Last week, you may recall, began with the thirty-fifth anniversary of my mother’s death, followed by my agent dumping me, then rounded out by another house falling through while the Train House came back into play.
So what I really didn’t need on Friday was the call from Zachary’s camp director telling me he had gotten into a fistfight.
Awesome.
“As a camp director, I have to tell you that we can’t have hitting at our camp. As a mother, I have to tell you that he probably did the best thing he could have done for his self-esteem.” The other kids were teasing him, Zach’s feelings got hurt, and then the fight started.
While at camp, Zach claimed he threw the first punch while the other child insisted he had done it. By the time I picked him up, however, Zach decided that first the other child had sat on him, so Zach had, in turn, sat on the other child. “Why didn’t you tell the counselors?” I asked.
“I couldn’t. He was sitting on me.” Can’t argue with that.

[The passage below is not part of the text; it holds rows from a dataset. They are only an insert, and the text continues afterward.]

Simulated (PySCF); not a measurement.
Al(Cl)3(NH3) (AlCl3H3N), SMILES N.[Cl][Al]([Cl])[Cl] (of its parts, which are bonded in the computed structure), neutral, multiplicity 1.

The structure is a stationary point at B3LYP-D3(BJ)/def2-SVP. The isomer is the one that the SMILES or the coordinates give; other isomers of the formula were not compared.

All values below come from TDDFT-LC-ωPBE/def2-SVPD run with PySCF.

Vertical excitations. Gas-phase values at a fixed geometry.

The good news is that my thirty-five pound almost-six-year-old can defend himself. The bad news is that he gets in trouble for it. Now, I don’t like to encourage fighting, so I tell him never to hit first. When he does hit first, I bring down the wrath of an angry mama upon him. However, I also tell him that if another kid physically attacks him, he should defend himself. That is advice I stand by. Never hit first, but always hit harder. If everyone followed that coda, we’d have no more fighting.
The camp treats all physical fighting as equal. I get why, really I do. But I’m still not teaching my kid to sit there and get pounded until a counselor shows up to rescue him.